2. The apparatus of claim 1, further comprising: a blending
apparatus, for ensuring that said beads and dough are stored in
amounts in accord with a pre-determined proportion.
3. The apparatus of claim 1, wherein said bead mechanism further
comprises: a freezing chamber, containing LN2 a drip mechanism; and
an auger for transporting said frozen beads upwards from the bottom
of the freezing chamber.
4. The apparatus of claim 3, wherein said drip mechanism is a tray
with apertures of a predetermined size, chosen according to the
composition of the ice cream mix being dripped therethrough.
5. The apparatus of claim 1, further comprising: a container, for
receiving the output of said volumetric bagger.
6. (canceled)
7. The apparatus of claim 1, wherein said beads are dairy based and
comprise cream, milk, butter, or eggs.
8. The apparatus of claim 1, wherein said shapes are cubes,
triangles, or hearts.
9.-31. (canceled)
32. An apparatus for combining beaded ice cream and cookie dough,
comprising: a bead mechanism configured to cryogenically
manufacture beads of ice cream; a dough mechanism configured to
supply shapes of dough, wherein the dough mechanism is further
configured to supply the shapes of dough at a predetermined
temperature; a blending apparatus configured to receive the beads
of ice cream and the shapes of dough generate a combination of the
beads of ice cream and the shapes of dough at the predetermined
temperature; and a volumetric bagger, for measuring and then
storing the combination as blended.
33. The apparatus of claim 32, wherein the predetermined
temperature is about 0.degree. F.
34. The apparatus of claim 32, wherein the predetermined
temperature is room temperature.
Description
CROSS-REFERENCE TO RELATED APPLICATIONS
[0001] This application is a continuation, and claims priority, of
U.S. patent application Ser. No. 10/947,030 filed Sep. 22, 2004
which claims priority to U.S. Provisional Patent Application No.
60/504,832, which was filed on Sep. 22, 2003, the disclosures of
which are hereby incorporated by reference in their entirety.
FIELD OF THE INVENTION
[0002] This invention relates generally to manufacturing a product
which combines beaded ice cream and cookie dough.
BACKGROUND OF THE INVENTION
[0003] Food products such as ice cream have been marketed in a
variety of contexts. Because ice cream is such a lucrative market,
manufacturers are always seeking a new market niche. Consequently,
an ice cream product which is unique and tastes good while
combining popular flavors is desired.
BRIEF SUMMARY OF THE INVENTION
[0004] This invention has as its primary objective a method and
apparatus for combining beaded ice cream with dough shapes. A
further objective of the present invention is to achieve this
combination in a variety of percentages of both ingredients, and to
do so in a way that can be reliably and accurately reproduced.
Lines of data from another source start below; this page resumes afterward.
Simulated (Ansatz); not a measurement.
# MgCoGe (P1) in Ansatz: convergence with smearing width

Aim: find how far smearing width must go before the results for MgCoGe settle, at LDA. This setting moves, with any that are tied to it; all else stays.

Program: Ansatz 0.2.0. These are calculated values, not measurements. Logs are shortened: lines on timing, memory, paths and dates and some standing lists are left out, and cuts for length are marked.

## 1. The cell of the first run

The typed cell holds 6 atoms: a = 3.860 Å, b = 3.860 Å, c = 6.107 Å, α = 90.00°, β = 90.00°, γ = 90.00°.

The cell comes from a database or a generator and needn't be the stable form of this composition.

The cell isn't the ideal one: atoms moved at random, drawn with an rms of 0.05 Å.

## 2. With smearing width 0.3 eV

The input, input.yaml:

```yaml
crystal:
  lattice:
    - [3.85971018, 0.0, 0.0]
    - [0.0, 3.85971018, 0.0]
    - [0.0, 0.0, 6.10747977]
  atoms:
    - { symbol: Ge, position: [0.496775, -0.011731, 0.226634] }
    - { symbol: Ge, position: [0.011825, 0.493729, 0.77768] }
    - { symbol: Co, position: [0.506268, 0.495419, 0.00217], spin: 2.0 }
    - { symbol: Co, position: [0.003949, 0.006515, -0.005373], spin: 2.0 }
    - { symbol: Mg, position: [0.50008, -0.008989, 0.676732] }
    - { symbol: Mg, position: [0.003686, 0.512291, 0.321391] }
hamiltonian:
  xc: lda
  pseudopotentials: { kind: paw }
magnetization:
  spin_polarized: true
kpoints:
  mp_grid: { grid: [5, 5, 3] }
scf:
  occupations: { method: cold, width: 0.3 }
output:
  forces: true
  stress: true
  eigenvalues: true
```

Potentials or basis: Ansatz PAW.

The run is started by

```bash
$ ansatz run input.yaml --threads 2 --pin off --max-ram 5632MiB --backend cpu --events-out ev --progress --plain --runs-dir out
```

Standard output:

[0005] These and other objects and advantages of the invention will
become readily apparent as the following description is read in
conjunction with the accompanying drawings and claims.
BRIEF DESCRIPTION OF THE DRAWINGS
[0006] FIG. 1 shows a plan view of the present invention.
DETAILED DESCRIPTION OF THE PREFERRED EMBODIMENTS
[0007] FIG. 1 shows an apparatus 100 that may be utilized to
produce free-flowing, frozen alimentary dairy products in
accordance with the method of the present invention. It should be
recognized that this apparatus 100 is merely being described as an
example of one type of apparatus designed for this purpose. Other
designs may, of course, be utilized in accordance with the present
method to produce the free-flowing, frozen alimentary dairy
product.
[0008] As shown in FIG. 1, the apparatus 100 includes a beading
mechanism 10 and a dough mechanism 60, both of which output food
products to a bagging mechanism 70. Specifically, the beading
mechanism produces beads B, while the dough mechanism contains
shapes S that may have been produced elsewhere. The beads B and
shapes S are combined and bagged by the bagging mechanism 70.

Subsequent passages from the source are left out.